Five specific areas come to mind:
Cyber defence
The first is cyber defence. NATO experiences 200 million incidents on its networks every day and around 200 more serious intrusion attempts every month. This level of hostile activity is also what Allies are experiencing as the ‘new normal’ in the cyber domain. NATO’s first task has been to upgrade the protection of its own networks by giving the NATO Cyber Incident Response Capability (NCIRC) additional capabilities for earlier detection and more rapid response to cyberattacks. Two Rapid Response teams have also been created to assist Allies, as well as to manage incidents affecting NATO itself.

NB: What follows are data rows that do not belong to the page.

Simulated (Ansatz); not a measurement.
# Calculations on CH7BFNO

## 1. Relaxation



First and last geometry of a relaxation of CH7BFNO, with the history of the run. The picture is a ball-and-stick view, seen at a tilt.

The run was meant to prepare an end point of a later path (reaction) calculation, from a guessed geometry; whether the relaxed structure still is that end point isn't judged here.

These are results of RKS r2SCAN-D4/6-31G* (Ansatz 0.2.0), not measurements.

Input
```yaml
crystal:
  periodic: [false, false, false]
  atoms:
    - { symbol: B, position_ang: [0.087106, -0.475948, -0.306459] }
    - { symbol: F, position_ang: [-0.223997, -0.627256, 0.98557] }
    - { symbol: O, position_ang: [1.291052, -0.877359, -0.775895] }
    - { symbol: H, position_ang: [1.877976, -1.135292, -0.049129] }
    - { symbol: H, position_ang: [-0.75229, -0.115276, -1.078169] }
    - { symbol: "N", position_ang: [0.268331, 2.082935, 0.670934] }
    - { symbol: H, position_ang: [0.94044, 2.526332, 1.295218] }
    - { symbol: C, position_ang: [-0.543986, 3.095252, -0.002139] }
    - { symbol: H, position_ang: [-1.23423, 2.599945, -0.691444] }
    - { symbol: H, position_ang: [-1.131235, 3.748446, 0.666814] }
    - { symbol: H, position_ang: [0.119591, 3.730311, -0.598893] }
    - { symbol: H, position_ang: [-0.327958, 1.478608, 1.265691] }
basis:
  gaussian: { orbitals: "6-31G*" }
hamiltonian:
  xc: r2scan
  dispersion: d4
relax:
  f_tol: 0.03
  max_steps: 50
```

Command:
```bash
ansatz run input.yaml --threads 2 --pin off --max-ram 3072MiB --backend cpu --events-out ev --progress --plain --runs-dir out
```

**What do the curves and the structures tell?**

NATO has now moved on to help Allies improve their cyber resilience by introducing capability targets into the NATO defence planning process and devising a new memorandum of understanding between NATO and individual Allies to establish secure connectivity and arrangements for information-sharing and crisis management. A number of Allies have come together to develop specific capabilities in fields such as a malware information-sharing platform, training and education, and systems configuration for effective decision-making.
The NATO Cooperative Cyber Defence Centre of Excellence in Estonia has helped NATO to organize state-of-the art annual exercises to improve the skills of cyber operators using a cyber range that Estonia has transferred to NATO.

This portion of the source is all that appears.